Plague Furnace. I've had good luck with mine. I'ts a bit vulnerable because it (and the unit with it) is frenzied, and neither the Furnace nor the guy riding it have any kind of save (and the hero only has 2 wounds) but if you can crash into something on a charge you've got a decent chance of doing enough damage to win that initial round of combat by a big number. It can't face off against some of the tougher/armoured stuff as well, though.
Plague Censer Bearers. If they're within range of a unit pushing a Plague Furnace, they're stubborn. They've gained an extra attack since the last book, plus they've gone down in points.
Grey Seer. He's got the same LD as the Warlord, so there's little reason to take the Warlord unless you want to make a combat oriented Lord. But the Warlord would never stand up to most of the badass combat characters (Vamps, Chaos, etc.) I tried the Screaming Bell once, but wasn't too impressed with it. A couple of the guys at the store seem to think it's good - it makes the unit pushing it unbreakable, it rings and gives benefits, and it's got a 4+ save. I may try it again to see if I have better luck with it.
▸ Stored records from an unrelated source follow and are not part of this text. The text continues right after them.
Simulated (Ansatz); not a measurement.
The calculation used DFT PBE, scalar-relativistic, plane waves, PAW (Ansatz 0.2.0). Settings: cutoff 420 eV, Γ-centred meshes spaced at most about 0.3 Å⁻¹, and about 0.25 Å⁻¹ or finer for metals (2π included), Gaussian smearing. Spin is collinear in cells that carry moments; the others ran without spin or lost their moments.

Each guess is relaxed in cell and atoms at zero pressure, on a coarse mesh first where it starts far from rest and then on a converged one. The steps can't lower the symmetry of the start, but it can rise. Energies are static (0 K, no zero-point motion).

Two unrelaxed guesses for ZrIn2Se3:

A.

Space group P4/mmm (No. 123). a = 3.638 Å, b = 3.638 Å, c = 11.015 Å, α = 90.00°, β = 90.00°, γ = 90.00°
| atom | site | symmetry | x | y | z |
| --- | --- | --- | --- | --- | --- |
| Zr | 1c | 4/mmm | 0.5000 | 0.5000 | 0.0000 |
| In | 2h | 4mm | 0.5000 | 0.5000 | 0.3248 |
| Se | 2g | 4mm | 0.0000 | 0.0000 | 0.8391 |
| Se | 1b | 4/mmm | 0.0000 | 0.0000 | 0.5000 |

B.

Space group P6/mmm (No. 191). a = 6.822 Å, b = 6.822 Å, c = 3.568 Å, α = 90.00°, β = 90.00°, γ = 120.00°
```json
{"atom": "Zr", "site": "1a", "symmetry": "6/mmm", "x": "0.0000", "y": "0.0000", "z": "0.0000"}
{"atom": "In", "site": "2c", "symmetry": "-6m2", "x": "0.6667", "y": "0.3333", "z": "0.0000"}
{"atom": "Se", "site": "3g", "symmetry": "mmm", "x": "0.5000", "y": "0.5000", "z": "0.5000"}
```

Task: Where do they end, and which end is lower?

Warp Lightning Cannon. It's still got the random strength roll like before (which has screwed me a couple times) but it works like a cannon plus a catapult template at the end. And it also got cheaper since last book. And the new Skaven templates don't have partial hits anymore -- anything touched by the template is automatically hit. If you can guess cannon ranges decently, the WLC is good. One of the other Skaven players I know argues with me that the Doomwheel is better. I'm not sure I like it as much, but I haven;t tried it yet. I may give it a spin (haha) just to see how it works.
Warplock Augmented Weapon. (Item) It gives +1A and +1S. I've been putting it on the Plague Priest, giving him a total of 5 S5 attacks. Not bad for a crappy little Skaven hero.
Assassin. He's not that great, but he can wander in from off any table edge, he comes with a 4+ ward (dodge) save, and can take down minor heroes, wizards, artillery crew, etc. pretty well.
What I *don't* like:
Stormvermin. I still think they are too many points and don't do anything impressive. Some people take them because they can get a magic banner and can push the Screaming Bell. I'd leave them at home unless I really needed the magic banner. (The BSB and Monks can also take a magic banner.)
Rat Ogres. Just like the Stormvermin. They got a little better, but still don't seem like that great of a buy.
Ratling Gun. Went from being a must-have in the old book, to only so-so in the new one. Still vulnerable to being taken down with missile fire, like all the other weapon teams.
Jezzails. They're still OK, I guess. But they don't skirmish anymore, so they have to be pointed at the right target to shoot. Even under the old rules they tended to be vulnerable to panicking off the table if they took a couple hits or if a terror-causing flying critter landed nearby. I'd rather use the Special slots for monks, Plague Censor Bearers, etc.
What I'm ambivalent about:
Clanrats. They're still worth taking for their ranks, outnumbering, etc. And they got a bit cheaper. Just watch what they get into combat with, because they still can't fight.
Slaves. More of the same, plus they are instantly gone if they break from combat. They have a chance of doing damage when this happens, but I don't think I've caused any wounds from this.
Giant Rats. They fight in two ranks now. Actually, they've got some potential to be cool. I just haven't had it work out yet. Someone suggested casting Warp Frenzy on them, giving them +2A, since they fight in two ranks. I might have to try that.
Globadiers. They can be good if they get the right target.
Weapon Teams. I've had no luck with the Warpfire Thrower, though it should do OK against some stuff. The Globe Mortar seems decent if you can nail heavy cavalry with it, since they get no armour save. I used the Doom Flayer once, in a small game, and it did great. But I need to see it in action more before I decide.
Gutter Runners and Night Runners. Both seem to have their uses, but I don't have enough experience with them in the new book yet. I keep forgetting to roll for my Gutter Runners to come on the table, so they never actually get in the game.